OpenAPC / openapc-de

Collect and disseminate information on fee-based Open Access publishing
https://treemaps.openapc.net/
121 stars 118 forks source link

How to reference copies in institutional repositories or CRIS systems #55

Closed njahn82 closed 8 years ago

njahn82 commented 9 years ago

Many institutions register Open Access journal articles also in their local repositories or CRIS systems. Often, these metadata records contain useful information someone wants to reuse.

The question is how to reference these sources effectively within our dataset. So far, we record the base.url and the repo.id. As @tullney has suggested to me, OAI identifier or the link to the landing page could be used instead. This would increase the discoverability and reuse of the institutional records through the dataset.

Any comments or suggestions?

ioverka commented 9 years ago

If we would want to collect metadata for the journal articles listed in openAPC, we probably would try to request the md records from CrossRef first - simply because the DOI seems to be available for most records in openAPC. I'm not a fan of storing the repository's base.url or any links to specific landing pages in the openAPC dataset (who is supposed to update this in 5 years?). But the OAI identifier could be helpful - as long as something like the OAI data provider registry is around and up-to-date.

tullney commented 9 years ago

I can't say how useful the metadata stored in local systems is, and getting additional metadata via the DOI seems to be the right (first) thing to do. There is another benefit of having a link to the institutional repository: Documentation that the open access article has been archived by that institution, something that I'd like institutions to do. Additional metadata and a link to another copy should be reason enough to at least enable putting that information in the files. It allows us to do some basic analyses around "Do funded articles go into local repository systems?".

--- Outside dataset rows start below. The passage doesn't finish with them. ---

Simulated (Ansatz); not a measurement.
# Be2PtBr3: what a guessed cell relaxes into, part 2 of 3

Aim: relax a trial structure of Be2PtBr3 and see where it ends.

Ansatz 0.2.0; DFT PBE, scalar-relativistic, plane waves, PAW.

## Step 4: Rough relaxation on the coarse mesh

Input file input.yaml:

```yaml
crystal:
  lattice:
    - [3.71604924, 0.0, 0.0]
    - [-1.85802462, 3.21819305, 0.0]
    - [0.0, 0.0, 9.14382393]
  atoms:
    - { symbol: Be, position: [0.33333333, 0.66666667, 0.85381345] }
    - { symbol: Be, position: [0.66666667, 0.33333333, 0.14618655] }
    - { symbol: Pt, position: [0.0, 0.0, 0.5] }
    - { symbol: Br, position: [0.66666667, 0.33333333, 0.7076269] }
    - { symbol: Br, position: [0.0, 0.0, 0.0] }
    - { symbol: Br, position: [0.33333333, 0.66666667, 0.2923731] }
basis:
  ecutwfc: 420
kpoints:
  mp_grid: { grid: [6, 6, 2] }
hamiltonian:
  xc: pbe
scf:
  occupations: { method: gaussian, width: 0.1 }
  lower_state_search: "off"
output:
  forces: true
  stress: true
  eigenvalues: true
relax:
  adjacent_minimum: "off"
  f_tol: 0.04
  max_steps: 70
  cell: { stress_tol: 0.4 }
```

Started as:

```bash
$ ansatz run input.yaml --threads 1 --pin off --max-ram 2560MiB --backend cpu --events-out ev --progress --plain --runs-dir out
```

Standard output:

joschirr commented 9 years ago

The OAI identifier is not stable (it's local to the repository instance, may change due to platform migration). Hence storage of PIDs (URN, DOI, ...) is helpful. It would be a nice feature of academic search engines to provide metadata lookup via and across different PIDs.

ioverka commented 9 years ago

@tullney In our instance there could be a record in the repository without a full text attached to it, so it would be difficult to derive the archiving status directly from the provision of a link. In addition, raising the information ("Has the article been uploaded?") would require additional resources - due to the fact that the IR is filled by a completely different group of people in our organization. I'm not sure if we would invest in that.

@joschirr You proved my premise to be wrong, so I recall the conclusion ;)

tullney commented 9 years ago
  1. We could also think about just dropping the two columns from the csv sample to close the issue; anyone interested in locally archived versions, related publications, etc. could query other systems and use the DOI from the OpenAPC database.
  2. I wouldn't think of any kind of repository/CRIS column as mandatory. I still think it could be useful to provide some guidance for those who want to add this information. This could also be someone else, doesn't have to be the team/institution that provided the payment information.
  3. If the repository uses new identifiers for e.g. post-print copies (DOI/URN/Handle), this could be useful to have, too. Doesn't change a lot regarding increased workload, making things more complex, etc. compared to OAI-Identifier, though.
tullney commented 8 years ago

base.url and repo.id will be removed from apc_de.csv.